BRINGING ASIAN RACING TO THE WORLD

David Morgan

Chief Journalist

A A A

COMMENT | Doyle deserves a Hong Kong offer

Hong Kong needs to get back on the front foot in its recruitment of top jockeys who are women.

What does it take for the Hong Kong Jockey Club (HKJC) to offer a licence – long-term or short – to an overseas jockey? A championship under the belt would help, for sure; a Group One win on the resume would likely be required. A Classic win? Notable successes at major festivals? Proven winning ability in multiple international jurisdictions? A top three position in a top tier premiership?

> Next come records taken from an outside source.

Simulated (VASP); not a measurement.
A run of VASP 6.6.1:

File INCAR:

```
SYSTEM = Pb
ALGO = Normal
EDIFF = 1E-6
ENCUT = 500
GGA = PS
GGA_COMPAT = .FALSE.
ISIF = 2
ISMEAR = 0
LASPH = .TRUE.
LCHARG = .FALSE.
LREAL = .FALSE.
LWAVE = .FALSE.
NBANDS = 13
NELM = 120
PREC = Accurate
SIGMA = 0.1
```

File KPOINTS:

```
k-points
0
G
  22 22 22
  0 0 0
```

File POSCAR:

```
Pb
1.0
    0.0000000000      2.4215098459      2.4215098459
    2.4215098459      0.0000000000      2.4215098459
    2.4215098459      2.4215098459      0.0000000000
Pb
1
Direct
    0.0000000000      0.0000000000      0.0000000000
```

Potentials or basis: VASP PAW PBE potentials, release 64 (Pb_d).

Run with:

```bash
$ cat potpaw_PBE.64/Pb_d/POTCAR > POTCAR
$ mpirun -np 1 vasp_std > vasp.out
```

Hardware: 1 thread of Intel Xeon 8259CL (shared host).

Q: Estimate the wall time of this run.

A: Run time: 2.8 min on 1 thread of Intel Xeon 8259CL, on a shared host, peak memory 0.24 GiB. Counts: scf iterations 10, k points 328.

The above combined should certainly do it. Champion jockey title aside (there’s time for that yet) Hollie Doyle ticks the boxes. If the Club’s licensing committee does not already have her high on the list for at least a winter contract, it really should have.

Europe’s outstanding female rider is currently second in the British title race and is rolling off another Group One win on her Prix de Diane heroine Nashwa at ‘Glorious Goodwood’ last week. She has also bagged a Coventry Stakes at Royal Ascot this season, nailed a famous high-weighted staying handicap victory in the Northumberland Plate on another of her Group One winners, Trueshan, and has notched more than 100 wins in a year for the fourth time in a row.     

A A A
SHARE

Hollie Doyle scores aboard her great stayer Trueshan at Ascot in 2020. (Photo by Alan Crowhurst/Getty Images)

Hollie Doyle wins the Nassau Stakes on Nashwa at Goodwood. (Photo by Adam Davy/PA Images via Getty Images)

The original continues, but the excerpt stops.